It will be possible to associate higher-level descriptive
metadata with digital component parts of the object (e.g. for the
purposes of citation).
B. Functions required where applicable
The following requirements are distinguished from those cited
above (4A) because they cannot be met by all digital masters. For
example, pagination can only be faithfully supplied where pages
are enumerated in the physical source. Placeholders for missing
pages can only be reliably supplied for pages that are known to
be missing.
Where possible, masters will support navigation to, between,
and among logical structures (e.g. chapters for monographs;
volumes, parts, and issues for serials) and significant features
(e.g. tables, illustrations, blank pages). Citation of those
features will also be supported.
Where applicable and in a manner appropriate for the physical
object in question, any enumeration found on pages of the
physical object will be represented. Representation will maintain
all variations in the enumeration of the physical object's
component parts (signature pages, preface, etc.)

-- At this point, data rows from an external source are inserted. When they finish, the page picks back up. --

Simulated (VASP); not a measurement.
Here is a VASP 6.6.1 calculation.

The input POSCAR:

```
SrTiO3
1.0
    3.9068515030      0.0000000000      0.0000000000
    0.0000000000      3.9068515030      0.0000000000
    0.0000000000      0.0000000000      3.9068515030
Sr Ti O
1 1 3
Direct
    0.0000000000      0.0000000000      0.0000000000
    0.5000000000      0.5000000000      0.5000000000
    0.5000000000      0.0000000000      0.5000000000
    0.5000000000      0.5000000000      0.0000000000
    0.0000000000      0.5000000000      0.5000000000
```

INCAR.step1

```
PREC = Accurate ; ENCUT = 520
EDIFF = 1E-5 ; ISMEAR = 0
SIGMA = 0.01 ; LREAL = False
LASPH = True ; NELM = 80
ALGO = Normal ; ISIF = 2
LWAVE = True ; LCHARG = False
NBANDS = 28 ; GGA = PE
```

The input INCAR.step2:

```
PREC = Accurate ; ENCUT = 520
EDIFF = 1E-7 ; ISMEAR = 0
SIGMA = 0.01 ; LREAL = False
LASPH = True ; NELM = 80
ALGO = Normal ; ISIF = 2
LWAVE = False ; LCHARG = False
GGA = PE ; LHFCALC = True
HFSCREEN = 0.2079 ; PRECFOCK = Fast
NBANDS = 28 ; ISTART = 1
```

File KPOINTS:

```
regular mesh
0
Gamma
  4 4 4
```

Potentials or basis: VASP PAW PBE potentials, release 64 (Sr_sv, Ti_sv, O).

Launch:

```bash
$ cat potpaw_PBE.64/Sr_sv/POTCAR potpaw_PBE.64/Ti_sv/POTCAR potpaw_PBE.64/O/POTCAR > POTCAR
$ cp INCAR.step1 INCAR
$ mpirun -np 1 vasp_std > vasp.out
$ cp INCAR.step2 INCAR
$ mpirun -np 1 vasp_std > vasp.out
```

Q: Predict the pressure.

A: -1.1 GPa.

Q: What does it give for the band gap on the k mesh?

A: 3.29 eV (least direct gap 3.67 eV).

Placeholders for known missing pages will be included as
sequenced components. In the interest of creating complete
digital masters, missing pages and other components should be
identified as such in higher-level metadata. Where page images
are supplied by third parties, information to that effect should
be noted in descriptive metadata.
C. Functions strongly preferred
The following functions are useful and recommended, but not
required.
High-level logical structures will be identified (e.g. for the
purpose of rendering and navigation).
- For monographs, logical structures may include title pages,
tables of contents, lists of illustrations, indexes, chapters,
etc.
- For serials, logical structures may include volumes, parts,
issues, articles, etc.
- Significant features such as tables, illustrations, blank,
missing and supplied pages, maps, etc. will be identified (e.g.
for the purpose of rendering and navigation).
For the purposes of citation, etc., it will be possible to
support association of higher-level metadata with enumerated
pages, logical structures, and features as identified.
Representing page rectos and versos for the purpose of
printing faithful codices.
1. The Benchmark Working Group (2001-2002) included: Daniel
Greenstein (DLF); Anne Kenney (Cornell); John Price Wilkin
(University of Michigan); Ron Murray (Library of Congress); Robin
Dale (RLG); Eileen Fenton (JSTOR); Carla Montori (University of
Michigan) Judith Thomas (University of Virginia); Chris Ruotolo
(University of Virginia) Sherry Byrne (University of Chicago);
Janet Gertz (Columbia University) Stephen Chapman (Harvard
University); Daniel McShane (University of Virginia); David Ruddy
(Cornell University); Robin Wendler (Harvard University).
Sections 1-3 prepared on July 30, 2001 (rev. December 6, 2002);
Sections 4-6 prepared on March 26, 2002 (rev. December 6,
2002).
2. Dale Flecker, "Registry of Digital
Reproductions of Paper-based Monographs and Serials: Functional
Requirements," DLF, December 2001, http://www.diglib.org/collections/reg/regpapfunc.htm.
3. 600 dpi will capture roman scripts
down to 6-point type with the microfilm QI equivalent of 8.
Smaller text, scripts with fine lines and small dots and other
diacritics (like italics, Arabic, etc.) need higher resolution to
be captured completely.